Dynamic Service Parameter Negotiation in the 5G Era

Abstract: Network operators provide an ever-growing service portfolio. The diversity and the complexity of these services have been raising technical challenges for many years, not only during the service design phase but also during the service operation phase. The emergence of Software-Defined Networking (SDN) techniques has often been the opportunity to make debatable promises about their ability to facilitate the automation of service delivery procedures. Reality is much different. Process automation is often restricted to dynamic configuration tasks, whose steering relies upon decision-making procedures that remain “manually declarative”: the data that are used to feed the computation logic that will drive the execution of configuration tasks are statically declared. Automation is actually far more protean and relies upon a set of functions and control loops that interact in a deterministic and sometimes autonomic fashion. Dynamic service parameter exposure and negotiation is one of those functions that should greatly contribute to the fully automated delivery of services in (SDN-enabled) 5G environments. The talk will discuss an approach to such negotiation scheme, and pick the iconic example of Internet of Things (IoT) services to illustrate its benefits as well as foreseen challenges

Christian Jacquenet (Orange Labs, France)

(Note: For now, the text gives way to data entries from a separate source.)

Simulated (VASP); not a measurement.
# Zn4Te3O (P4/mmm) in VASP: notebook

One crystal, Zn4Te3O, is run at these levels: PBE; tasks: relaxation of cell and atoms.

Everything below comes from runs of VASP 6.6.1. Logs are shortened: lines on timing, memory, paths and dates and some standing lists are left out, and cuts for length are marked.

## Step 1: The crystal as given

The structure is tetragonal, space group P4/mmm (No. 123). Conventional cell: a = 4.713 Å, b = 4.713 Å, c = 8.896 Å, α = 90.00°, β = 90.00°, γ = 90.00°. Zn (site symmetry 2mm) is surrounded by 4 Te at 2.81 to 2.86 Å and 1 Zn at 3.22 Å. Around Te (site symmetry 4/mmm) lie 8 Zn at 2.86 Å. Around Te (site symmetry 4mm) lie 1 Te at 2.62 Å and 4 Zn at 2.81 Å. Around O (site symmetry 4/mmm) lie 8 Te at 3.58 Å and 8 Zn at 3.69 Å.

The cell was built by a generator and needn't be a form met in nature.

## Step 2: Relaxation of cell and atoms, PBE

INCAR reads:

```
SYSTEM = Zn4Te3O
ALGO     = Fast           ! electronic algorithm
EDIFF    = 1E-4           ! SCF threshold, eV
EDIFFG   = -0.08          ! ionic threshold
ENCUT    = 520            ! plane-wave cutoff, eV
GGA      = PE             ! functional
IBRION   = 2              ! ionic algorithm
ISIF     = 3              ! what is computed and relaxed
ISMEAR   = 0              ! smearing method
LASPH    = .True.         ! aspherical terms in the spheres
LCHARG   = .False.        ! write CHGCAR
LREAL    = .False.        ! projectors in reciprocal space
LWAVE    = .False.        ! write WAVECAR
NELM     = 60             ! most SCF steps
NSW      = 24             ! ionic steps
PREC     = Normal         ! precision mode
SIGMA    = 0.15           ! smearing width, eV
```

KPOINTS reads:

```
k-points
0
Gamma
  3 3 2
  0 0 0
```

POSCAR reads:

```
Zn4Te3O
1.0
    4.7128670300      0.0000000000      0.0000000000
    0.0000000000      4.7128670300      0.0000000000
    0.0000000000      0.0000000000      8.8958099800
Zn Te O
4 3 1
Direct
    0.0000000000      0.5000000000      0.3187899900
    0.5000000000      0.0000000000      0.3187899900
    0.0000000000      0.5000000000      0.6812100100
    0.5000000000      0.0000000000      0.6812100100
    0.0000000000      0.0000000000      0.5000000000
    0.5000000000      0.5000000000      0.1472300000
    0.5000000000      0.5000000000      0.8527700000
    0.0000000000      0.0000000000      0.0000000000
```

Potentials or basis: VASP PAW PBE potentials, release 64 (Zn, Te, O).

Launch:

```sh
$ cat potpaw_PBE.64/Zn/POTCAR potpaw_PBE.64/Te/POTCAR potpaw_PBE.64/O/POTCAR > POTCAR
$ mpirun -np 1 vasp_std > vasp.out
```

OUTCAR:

Christian Jacquenet graduated from the Ecole Nationale Supérieure de Physique de Marseille, a French school of Engineers. He joined Orange in 1989, and he is currently the Referent Expert of the “Networks of the Future” Orange Expert community. Until recently, he was the Director of the Strategic Program Office for advanced IP networking within Orange Labs. He is also the head of Orange’s IPv6 Program that aims at defining and driving the enforcement of the Group’s IPv6 strategy. He conducts development activities in the areas of Software-Defined Networking (SDN), IP networking, automated service delivery procedures, including service function chaining techniques. He authored and co-authored several Internet standards in the areas of dynamic routing protocols and resource allocation techniques, as well as numerous papers and books in the areas of IP multicast, traffic engineering and automated IP service delivery techniques. He also holds several patents in the areas of advanced home and IP networking techniques.

Challenges in Validating 5G

Abstract: As the technologies that will be used in the 5G system become better known, it is becoming evident that validation of the system and its components will fundamentally change from the past. Testing NFV, SDN and MEC has deep impacts on the methodology used, while the reality of having 1000x the amount of connections in the system as a result of IoT brings in fresh new challenges. The massive small cell densification brought in by mmWave spectrum usage, and new system concepts such as the new service based architecture and network slicing also impact the metrics to be sought and measured when validating the design. The QoS metrics to be measured for new services offered are mostly known, but will have fear stricter constraints. This presentation will detail the impacts on test methodologies and architectures for 5G system validation. It will outline test plans and the environments to be used for such validation, as well as point towards industry activities that help the users work towards the goal of full system and component testing for the new 5G world.

Pierre Lynch (Ixia Solutions Group, Keysight Technologies, USA)

Pierre Lynch is a Lead technologist at Ixia. He has been working in the network testing industry since the beginning of his 20 year career. Pierre is working in the Product Management team, and is responsible for representing Ixia at industry forums and standards definition organizations (SDOs) relating to virtualization and mobility. He is the current Chair of the ETSI NFV ISG TST working group, and also participates in ETSI MEC, 3GPP, and various open source communities focused on NFV.
Pierre earned a Bachelor degree in Applied Computer Science from Université de Moncton, Canada, and a Bachelor degree in Electrical Engineering from the University of New Brunswick, Canada.